Scion (Originally Vamshavriksha in Kannada)

Author: S.L Bhyrappa

Translated by R. Ranganath Prasad

Genre: Translation/Fiction

Published by Niyogi Books

Pages: 520

MRP: Rs. 950/-

S.L Bhyrappa's Scion, translated from the Kannada original Vamshavriksha by R. Ranganath Prasad, is a masterful exploration of timeless existential questions through the lens of an Indian family saga spanning generations. Through intricately crafted characters facing moral dilemmas, Bhyrappa unfurls the duality of existence, challenging the reader's notions of right and wrong.

The book revolves around two Brahmin families whose destinies intertwine - the orthodox Shroty family and the progressive Rao family. The saga navigates complex themes of tradition versus modernity, duty versus desire, and the role of women in society.

At the heart of the narrative is Srinivas Shrotri, who steadfastly upholds dharma despite life's cruelties. His stoic adherence to tradition in the face of modern tumult makes him the moral anchor of the story. Though a fictional character, Shrotri's dignified grace evokes the aura of enlightened beings who have walked this sacred land through the ages to preserve its wisdom. He remains uncorrupted by life's dualities, maintaining equanimity whether fortune smiles on him or abandons him to adversity. Shrotri's perspective balances the arguments in the book, preventing definitive judgements on right versus wrong. He is the philosophical core around which the other vivid characters take shape.

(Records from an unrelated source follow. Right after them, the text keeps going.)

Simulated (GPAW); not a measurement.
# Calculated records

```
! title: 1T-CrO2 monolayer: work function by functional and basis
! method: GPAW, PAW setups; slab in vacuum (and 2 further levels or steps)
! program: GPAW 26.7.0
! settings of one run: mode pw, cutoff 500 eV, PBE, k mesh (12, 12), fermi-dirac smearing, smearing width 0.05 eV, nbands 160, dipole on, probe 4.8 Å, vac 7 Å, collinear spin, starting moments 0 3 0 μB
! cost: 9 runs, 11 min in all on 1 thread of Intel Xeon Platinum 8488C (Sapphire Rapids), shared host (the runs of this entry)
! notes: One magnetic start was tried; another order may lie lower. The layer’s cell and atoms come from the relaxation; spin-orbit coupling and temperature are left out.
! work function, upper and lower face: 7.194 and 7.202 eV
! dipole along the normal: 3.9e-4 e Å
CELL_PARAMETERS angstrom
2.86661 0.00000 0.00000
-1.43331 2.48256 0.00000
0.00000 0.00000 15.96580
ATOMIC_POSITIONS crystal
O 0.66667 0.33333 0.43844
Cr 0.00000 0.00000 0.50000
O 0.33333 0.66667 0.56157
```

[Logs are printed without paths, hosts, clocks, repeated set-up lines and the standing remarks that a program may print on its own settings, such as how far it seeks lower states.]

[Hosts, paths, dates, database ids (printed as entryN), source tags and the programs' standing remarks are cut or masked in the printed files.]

On the question of widow remarriage, we see the progressive stand of Rao contrasted with the plight of the child widow Nagalakshmi, torn between duty and desire. Her feminine innocence evokes sympathy as societal constraints throttle her life. But Shrotri's adherence to tradition provides the counterview.

Sadashiv Rao's unquenchable thirst for English education collides with Shrotri's belief in the ideals of indigenous gurukula education. But Bhyrappa etches Rao's character with nuance - his passion for knowledge is admirable even if his methods raise doubts. Rao's collegue Karuna displays similar hunter for education but her motivations highlight the gender inequality of those times.

At the heart of the saga is the complex character of Raja Rao whose inner turmoil mirrors the larger generational conflict between tradition and modernity. The chain of events leading to the devastating climax underscores the inescapable influence of karma.

The final 100 pages are emotionally charged as Bhyrappa masterfully crafts heart-wrenching twists. The book's shifting viewpoints and tragic events churned up questions in my mind about duty, destiny, societal constraints and rebellion. Bhyrappa offers no simple answers but urges contemplation of life's inherent contradictions. Scion stays with you long after, kindling philosophical debates within.

At just over 500 pages, the expanse of the story is a testament to Bhyrappa's astounding skill at intricately weaving complex narratives. That he penned it in just one month in 1965 is astonishing. His research into various schools of Indian philosophy enriches the book with authenticity. The elegance of Ranganath Prasad's translation must be applauded for making this Kannada classic accessible to wider audiences.

Scion is the work of a master storyteller at the peak of his powers. The character portrayals are so full-blooded that the line between fiction and reality blurs. The vividness of the character's inner worlds makes their moral struggles profoundly intimate. The narrative vozes between multiple perspectives with effortless grace, underscoring the difficulty of absolutist judgements. At a time when simplistic righteous outrage dominates public discourse, Scion's philosophical depth is a timely reminder that truth has innumerable facets difficult to disentangle.

In Scion, Bhyrappa displays his genius at portraying fictional lives with the complexity of real people. As one wades through the moral conundrums they face, preconceived certainties melt away. We realize the futility of snap judgements uninformed by wisdom. In shining light on eternal philosophical questions, Scion emerges as a modern classic that both moves and enlightens. It is an intellectually nourishing read, but also an emotionally stirring one. Warmly recommended for all lovers of literary fiction.